Article summary
Yesterday, I explained the different ways that errors can be represented in your code. Today I’ll talk about error handling, which is what makes errors such a tricky subject to begin with.
Why is error handling so difficult?
- There are typically many more ways for a system or operation to fail than to succeed.
- Error handling is often not a “local” event but one that takes place across multiple application layers.
- Errors are context-dependent, meaning that different parts of a system need to interpret the same error in entirely different ways.
- Handling errors across an application boundary forces you to represent the same error in two different ways.

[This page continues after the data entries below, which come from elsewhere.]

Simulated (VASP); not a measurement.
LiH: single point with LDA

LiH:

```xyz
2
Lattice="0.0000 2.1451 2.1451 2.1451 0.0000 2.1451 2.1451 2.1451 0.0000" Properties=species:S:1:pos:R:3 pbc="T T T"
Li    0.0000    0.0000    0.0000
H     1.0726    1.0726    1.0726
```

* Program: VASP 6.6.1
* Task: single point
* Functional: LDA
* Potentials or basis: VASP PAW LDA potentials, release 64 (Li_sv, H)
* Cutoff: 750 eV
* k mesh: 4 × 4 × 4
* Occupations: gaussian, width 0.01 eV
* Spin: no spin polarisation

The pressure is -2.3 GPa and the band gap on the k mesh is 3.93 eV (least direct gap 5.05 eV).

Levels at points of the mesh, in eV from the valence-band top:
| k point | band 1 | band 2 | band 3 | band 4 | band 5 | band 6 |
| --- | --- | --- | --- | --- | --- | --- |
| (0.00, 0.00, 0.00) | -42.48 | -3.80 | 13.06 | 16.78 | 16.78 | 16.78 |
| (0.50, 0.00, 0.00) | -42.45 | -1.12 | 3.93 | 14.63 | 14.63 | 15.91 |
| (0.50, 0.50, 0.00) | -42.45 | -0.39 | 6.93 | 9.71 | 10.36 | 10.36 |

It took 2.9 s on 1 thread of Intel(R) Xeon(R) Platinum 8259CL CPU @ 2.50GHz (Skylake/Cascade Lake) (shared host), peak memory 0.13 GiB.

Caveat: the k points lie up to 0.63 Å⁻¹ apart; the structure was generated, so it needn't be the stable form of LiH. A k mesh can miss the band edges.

These aspects of error handling mean that you’ll need to write a lot of code to handle everything thoroughly. If you aren’t programming with some foresight or strategy, that code will end up being hard to write, understand, and change. I hope this post will help you write error handling code that’s succinct and predictable.
The Process
You need to consider error handling when writing just about any imperative code. That doesn’t mean you need to implement handling in every single function, but you should be very intentional about including or excluding it.
Here’s a general procedure for error handling. These instructions may not feel very specific, and that’s because they aren’t. Details about how to handle errors vary drastically depending on the technologies you’re using and the goal of your application. This procedure, on the other hand, is meant to be applicable for just about any part of any program.
1. Which Failures Can Be Detected?
Look at the block of code you’re writing. Which failures can be detected by your code? Remember, failures are predictable errors, which means that there should be a logical answer to this question. If the code is making a network request, you need to detect network errors. If the code is parsing a spreadsheet to insert data into a database, then you need to detect file IO errors, parsing errors, domain model errors, and database errors.
Failures should be detected as soon as possible because you want to preserve context about how and why the error happened in order to handle it correctly. In other words, if code A calls into code B, and code B fails, then code B should detect the error and tell code A about it, instead of merely returning information that code A has to interpret as a success or failure.
2. Which Exceptions Should Be Detected?
Next, think about which exceptions should be detected by your code. Exceptions are errors that you don’t expect to happen, which means that you can’t count on detecting them near the “source” like you can for failures. Instead, you should detect exceptions where you can most conveniently react to them.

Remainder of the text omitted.